Fri | Dec 8, 2023

Chetwood Primary - we have done exceptionally well

Published:Wednesday | June 22, 2016 | 12:00 AMChristopher Thomas
Vilma Campbell (seated), principal of Chetwood Primary School in Montego Bay, with her school's top performing boy and girl for this year's GSAT exams, Moses Ward (left) and Danielle Williams (right), and their Grade Six teacher, Sandra Needham-Ellis. Danielle got the school's highest GSAT average at 98 per cent, while Moses copped a 94.5 per cent average.


Chetwood Primary School in Montego Bay has once again shown itself to be a major force in preparing students for the Grade Six Achievement Test (GSAT) following the performance of its top two students this year, Danielle Williams and Moses Ward.

Danielle, the school's top performing girl, copped its highest GSAT score with a 98 per cent average, while Moses, the top boy, got a 94.5 average.

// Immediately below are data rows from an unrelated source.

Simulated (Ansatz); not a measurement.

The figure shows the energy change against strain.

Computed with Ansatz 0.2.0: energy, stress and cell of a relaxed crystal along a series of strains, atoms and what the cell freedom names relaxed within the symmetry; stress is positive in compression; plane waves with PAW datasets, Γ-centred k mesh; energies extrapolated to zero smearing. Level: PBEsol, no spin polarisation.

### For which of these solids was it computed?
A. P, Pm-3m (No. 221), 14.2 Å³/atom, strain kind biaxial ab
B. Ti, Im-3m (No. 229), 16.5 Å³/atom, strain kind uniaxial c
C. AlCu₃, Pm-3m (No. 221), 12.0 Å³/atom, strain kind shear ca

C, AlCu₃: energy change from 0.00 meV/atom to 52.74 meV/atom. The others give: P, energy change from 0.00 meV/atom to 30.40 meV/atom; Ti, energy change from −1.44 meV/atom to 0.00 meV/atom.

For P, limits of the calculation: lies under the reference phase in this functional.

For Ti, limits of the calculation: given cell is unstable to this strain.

"I feel good about the result," said 12-year-old Danielle, who will attend Montego Bay High School and aspires to become a neurosurgeon. "I went to extra lessons, I did Saturday classes, I did a lot of studying at home, and I studied the Children's Own, The Observer, and the textbooks. I also studied with my friends in class. My mother gave me all the help she could, and I could not watch my movies."




Twelve-year-old Moses, who will be attending Herbert Morrison Technical High School, aspires to become a veterinarian or to join the Air Force Academy. He said: "I prepared by studying a lot. When I reached home after school, I looked over what I did, and did over what I got wrong. I got a lot of help from my parents; they helped me study mathematics."

Principal Velma Campbell congratulated both students and their grade-six classmates on their performance, and also praised the teachers and parents for their input.

"We are feeling very proud of our students' achievements this year, compared to other years. Although we did not get a top boy in the island this year, our students have done exceptionally well, as we have more than 20 students scoring over 90 per cent averages in the exam," said Campbell. "It is the work of the teachers, the work the students put in, and the parents' input. Children whose parents are involved in their school life and their educational achievements, these children do well."